Evidence rules and criteria per GOV.UK — Global Talent (Digital Technology), verified 5 July 2026. Since 4 August 2025 there is a single GOV.UK Stage 1 endorsement form; Tech Nation remains the endorsing body.
Can a cybersecurity professional get the Global Talent Visa?
Yes. Cybersecurity is core digital-technology work, and the endorsement does not turn on your job title — it turns on whether you can evidence the mandatory criterion plus at least two of the four optional criteria. Vulnerability researchers, penetration testers, red-teamers, detection and response engineers, threat-intelligence analysts, cryptography and application-security specialists, and security engineering leaders all sit inside the route. The practical question is never "does security count?" — it is "can you attribute your individual technical impact in a way an assessor can verify independently?" For a cybersecurity professional that is both the opportunity and the trap, because the strongest artefacts in this field are public, dated and externally credited, while much day-to-day security work is confidential and delivered as a team.
What counts as evidence for a cybersecurity professional?
Below is a criterion-by-criterion matrix. For each, the artefact types a cybersecurity professional actually holds, an anonymised worked example of a strong item, and the common failure mode that gets that item discounted. Nothing here is a keyword swap from a generic role — a credited CVE and a coordinated-disclosure timeline are true for a security researcher and for almost no other applicant.
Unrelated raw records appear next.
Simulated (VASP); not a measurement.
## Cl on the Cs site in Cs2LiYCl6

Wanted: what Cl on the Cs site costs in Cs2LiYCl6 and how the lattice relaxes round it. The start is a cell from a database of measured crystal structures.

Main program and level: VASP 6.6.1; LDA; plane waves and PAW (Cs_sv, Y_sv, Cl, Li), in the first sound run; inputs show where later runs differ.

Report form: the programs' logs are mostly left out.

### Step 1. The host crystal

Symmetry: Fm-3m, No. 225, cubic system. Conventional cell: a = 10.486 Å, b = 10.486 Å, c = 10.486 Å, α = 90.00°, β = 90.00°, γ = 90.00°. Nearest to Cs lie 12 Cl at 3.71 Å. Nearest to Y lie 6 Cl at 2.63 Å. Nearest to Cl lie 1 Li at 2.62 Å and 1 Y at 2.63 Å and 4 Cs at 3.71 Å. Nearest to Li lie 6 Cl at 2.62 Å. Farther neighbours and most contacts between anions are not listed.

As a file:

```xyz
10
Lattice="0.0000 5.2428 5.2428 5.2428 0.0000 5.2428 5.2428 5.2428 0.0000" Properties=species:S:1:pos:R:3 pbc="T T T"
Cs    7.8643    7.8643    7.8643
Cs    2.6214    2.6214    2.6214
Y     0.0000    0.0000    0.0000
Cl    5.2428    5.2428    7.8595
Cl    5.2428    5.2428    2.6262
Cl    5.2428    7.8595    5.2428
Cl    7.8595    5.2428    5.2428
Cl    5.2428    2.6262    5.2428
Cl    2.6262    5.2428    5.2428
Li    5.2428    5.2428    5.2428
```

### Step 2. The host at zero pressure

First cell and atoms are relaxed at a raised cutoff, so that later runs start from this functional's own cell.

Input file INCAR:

| Criterion | Your real artefacts | Worked example (anonymised) | Common failure mode |
|---|---|---|---|
| Mandatory Criterion — recognised as a leading or emerging talent | A body of credited CVEs; vendor advisories naming you; a widely adopted open-source security tool; keynote or main-track talks; documented industry-wide impact of your research | A CVE in a mass-market VPN client with a CVSS score, the vendor advisory crediting you by name, and download telemetry showing the patch reached millions of endpoints — evidencing impact beyond your employer | Leading a security programme inside one company, described as strategy, with no external artefact showing the wider field recognised the work |
| OC1 — recognition for work beyond the applicant's occupation | Conference talks (invited, not employer-organised); CVE credits and Hall-of-Fame listings; being cited or referenced by other researchers; media coverage of your disclosure; community awards | An invited talk at an independent security conference, with the published agenda naming you as speaker, the recorded session, and third-party write-ups referencing your technique by name | A talk your employer paid to sponsor or arranged internally; a "webinar" hosted on the company's own site — read as employer promotion, not external recognition |
| OC2 — technical/commercial/entrepreneurial contribution as a security expert | Authored open-source security tooling; upstream commits to detection frameworks, fuzzers, SIEM rules or exploit-mitigation projects; a security product or feature you led; patents in security | A detection-engineering tool you authored, with the public repository, the commit history under your handle, star and fork counts, and issues from external users adopting it in production | Internal tooling that never left the company, evidenced only by a self-written description with no independent trace of adoption or authorship |
| OC3 — significant contribution to the field outside your day job | Coordinated/responsible disclosure work; running or maintaining a security community, CTF, or open dataset; mentoring outside your employer; bug-bounty leaderboard standing; standards or working-group participation | A responsible-disclosure timeline for a flaw in a widely used library — your initial report, the coordinated-disclosure correspondence, the assigned CVE and the public advisory — showing contribution to collective security beyond any one employer | Internal-only mentoring, or a bug reported privately and settled under NDA with no CVE, advisory, or any independently checkable trace |
| OC4 — academic contribution through published research | Peer-reviewed security papers; a conference proceedings paper; a well-cited technical write-up or whitepaper; a novel technique documented and referenced by peers | A peer-reviewed paper at an academic security venue with your authorship, the DOI, and citation records from later work building on your method | A company blog post published shortly before applying, generic in content, with no citation, peer review, or evidence anyone in the field engaged with it |
Criteria wording and the two-of-four requirement per GOV.UK, verified 5 July 2026. The optional-criteria labels above are working shorthand — always read the current official definitions before mapping your evidence.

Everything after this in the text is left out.